Wednesday, March 16, 2011

Book Review: The Fruit Hunters

The Fruit Hunters, written by Montrealer Adam Leith Gollner, had a lot to offer me as a reader and a person of food loving habits.  This book is separated into four sections: nature, adventure, commerce and obsession; it says so right on the cover.  Each of the sections has four chapters loosely following a narrative that follows the writer through the various phases of his becoming a fruit obsessive.

I was a little worried that this book would be some catalogue of unknown fruits or some travelogue raving foodie getting their trips paid for writing purple prose but I was wrong.  Of course, some of these elements are there but I was really surprised by the compactness of this book's information.  It was like reading Marshall McLuhan where you could unpack some of thoughts for a long time.  Throw away comments about United Fruit Company or the cashew nut and why we never find it really raw sent me to check the google.  So aside from the short reading time of two hours, it has caused me to lose serious hours looking for things like a picture of the coco-de-mer and many other oddities.

By the last quarter of the book, I was feeling in a sorrowful state around the corruption of the fruit business, the fate of most of the wild fruits and just what this all meant.  I have read enough about our food sources to know that fruit wasn't alone in the commodification and creation of a monoculture based on shipping food inefficiently all over the world for little gain but Gollner suggests a few bright spots.

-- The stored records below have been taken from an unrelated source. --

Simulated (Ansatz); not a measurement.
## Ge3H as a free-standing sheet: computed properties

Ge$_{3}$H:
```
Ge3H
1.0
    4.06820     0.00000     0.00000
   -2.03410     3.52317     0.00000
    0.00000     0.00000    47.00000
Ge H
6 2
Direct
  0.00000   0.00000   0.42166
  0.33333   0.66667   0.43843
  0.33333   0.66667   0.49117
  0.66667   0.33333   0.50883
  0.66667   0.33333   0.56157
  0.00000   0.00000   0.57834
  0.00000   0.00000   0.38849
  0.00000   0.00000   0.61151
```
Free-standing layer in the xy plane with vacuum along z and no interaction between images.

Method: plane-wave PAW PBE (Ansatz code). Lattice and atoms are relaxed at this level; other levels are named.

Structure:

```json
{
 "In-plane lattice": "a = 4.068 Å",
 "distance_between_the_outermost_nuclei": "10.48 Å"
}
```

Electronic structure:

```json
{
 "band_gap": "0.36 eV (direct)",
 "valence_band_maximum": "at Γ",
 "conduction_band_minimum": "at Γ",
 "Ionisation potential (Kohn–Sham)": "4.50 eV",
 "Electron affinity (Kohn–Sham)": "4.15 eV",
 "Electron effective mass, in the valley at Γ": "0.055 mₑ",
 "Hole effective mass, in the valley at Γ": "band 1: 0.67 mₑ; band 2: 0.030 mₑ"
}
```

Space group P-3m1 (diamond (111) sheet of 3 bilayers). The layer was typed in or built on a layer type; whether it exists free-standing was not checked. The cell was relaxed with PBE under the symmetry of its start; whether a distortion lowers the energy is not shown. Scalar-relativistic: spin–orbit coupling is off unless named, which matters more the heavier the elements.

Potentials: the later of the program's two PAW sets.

1.  Food scientists and fruit growers are working on food that will not only last long, look lovely but taste great.  The pluot is used as this example.
2.  Seed arks may allow us to find older more robust species that will be able to be brought back with great results or help with crossbreeding new variants.  The banana crisis is used to illustrate this.
3.  There are many species in the backyards of everyone including North Americans, forgotten fruit that may show promise away from these mass market creations.  Local and sustainable may be available for fruit if we just know where to look.  Think about pawpaws...That is what I am going to look out for this year as a project.

Anyways, all said, this was a great read and has kept me up at night.  I say to go ahead and find it.  I got my copy at Book City in hardback on one of the remainders shelf.  I will be putting it in our street's annual street sale but I will remember it for a long time.